Battle Simulations with Iron Python (part 2)

I previously wrote about modeling RTS battles with IronPython. In this entry I'll explore a new policy for attacking that was suggested on the last thread.

Previously, I compared 2 policies for picking which opponent to attack:

1. Attack the weakest enemy.
2. Attack a random enemy.

Each turn (eg, after each round of shooting each other), units reapplied their policy to pick a new target.

Timothy Fries asked what would happen if units kept their targets until they killed the target, rather than picking a new target each turn. I'll call that a "sticky" policy, which can serve as a modifier to another policy.  So a Sticky-random (SR) policy is a policy that randomly picks a target and attacks it until it destroys it, and then randomly picks the next target.

 

Code changes

It was very simple to adjust the python scripts for the new policy:

Our Unit class's PickTarget(self, army)  function gets changed from:

   def PickTarget(self, army):
    guy = self.fpAttackPolicy(army)
    assert(guy.IsAlive())
    return guy

To:

   def PickTarget(self, army):
    if (self.stickyTarget and self.target and self.target.IsAlive()):
      return self.target
    # use policy to pick a target.
    self.target = self.fpAttackPolicy(army)
    assert(self.target.IsAlive())
    return self.target

So now we remember the target in a member field and only pick a new target one the old target is dead. The sticky policy is only applied if stickyTarget is true.
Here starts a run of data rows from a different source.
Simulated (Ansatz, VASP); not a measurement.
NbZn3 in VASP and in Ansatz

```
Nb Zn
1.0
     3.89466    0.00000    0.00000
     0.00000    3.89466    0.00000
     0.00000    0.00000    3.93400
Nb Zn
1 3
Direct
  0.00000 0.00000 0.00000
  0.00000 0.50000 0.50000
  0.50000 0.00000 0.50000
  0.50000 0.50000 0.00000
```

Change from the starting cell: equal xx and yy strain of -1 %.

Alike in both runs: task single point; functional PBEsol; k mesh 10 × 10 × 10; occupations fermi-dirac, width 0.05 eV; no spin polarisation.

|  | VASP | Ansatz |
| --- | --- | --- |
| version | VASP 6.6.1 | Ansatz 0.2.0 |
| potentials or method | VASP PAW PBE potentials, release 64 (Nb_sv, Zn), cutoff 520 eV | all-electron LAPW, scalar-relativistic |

And then we add some new convenient builder functions (in addition to Make(), and MakeR()) to easily create armies with the Sticky-Random policy:

 # set the army policy to "sticky-attack" (don't pick a new target until it destroys the current one)
def Sticky(army):
  for x in army:
    x.stickyTarget = True
  return army

def MakeSR(size):
  return Sticky(MakeR(size))

 

Show it's fair

Let's look at two equally sized armies applying a stick-random policy fighting each other.  As with random, we'd expect the battles to average out as a tie.

This gets a vector of victory margins from 20 battles of 5-on-5. l1 is using an attack random policy (MakeR), l2 is using a sticky-random policy (MakeSR).

 l1 = frun(20, lambda: Battle(MakeR(5), MakeR(5)).victory)
l2 = frun(20, lambda: Battle(MakeSR(5), MakeSR(5)).victory)

Recall that the victory margin in Battle(x,y) is between -100% (army x wins with no damage) to +100% (army y wins with no damage).

Last time, we saw that the random policy is basically a tie with an average victory margin of 0% and a standard deviation under 5.

Here's a python function to compute standard deviation:

 # compute standard deviation against 0
def sd(l):
  import math
  return math.sqrt(sum([x*x for x in l])/len(l))

We can look at the average and standard deviation of each run:

>>> avg(l1)
-1.2
>>> avg(l2)
3.75
>>> sd(l1)
4.69041575982
>>> sd(l2)
16.7630546142

In both cases, the averages come close to 0. However, sticky-random has a significantly larger standard deviation than random (16 vs. 4).  In other words, overall stick-random averages out to a tie, but whoever does win, wins by a bigger margin than in an attack-random policy.

Quiz #1: Explain why sticky-random has a wide victory-margin spread than just random.

 

Random vs. Sticky-Random

We can see how an army using Random policy fares vs. an army using the Stick-Random policy.

 
def RvsSR(nMax, nTimes=1):
  return [  favg(nTimes, lambda : Battle(MakeR(i),MakeSR(i)).victory) for i in range(1,nMax+1)]

This is very similar to the matchups used last time, but we use MakeSR() instead of Make() or MakeR() to get an army of the appropriate policy.

Here's a chart showing the victory margin of all 3 matchups (R vs SR, R vs. W, SR vs w). In all cases of X vs Y, Y is the winning army and the graph shows Y's victory margin over X:

image

We can see that Attack-Weakest is the best policy. It beats the other two, and it even beats Random by a larger margin than Sticky-random does (the red line is consistently higher than the blue line).

So Sticky-random is an intermediate policy: it's better than just attack-random, but not as good as ganging up on the weakest.

 

Conclusion

A key takeaway was that with Python, it was very easy to both a) adjust the object model and b) run a wide variety of queries. (In fact, I found it harder to make the charts with Excel 2007 then I did to generate the data with Python)

 

We can objectively rank the attack policies from best to worst:

  1. Attack-weakest: attack the weakest target each turn
  2. Sticky-random: pick a random target and attack it until you kill it, and then pick a new random target
  3. Attack-random: attack a random target each turn.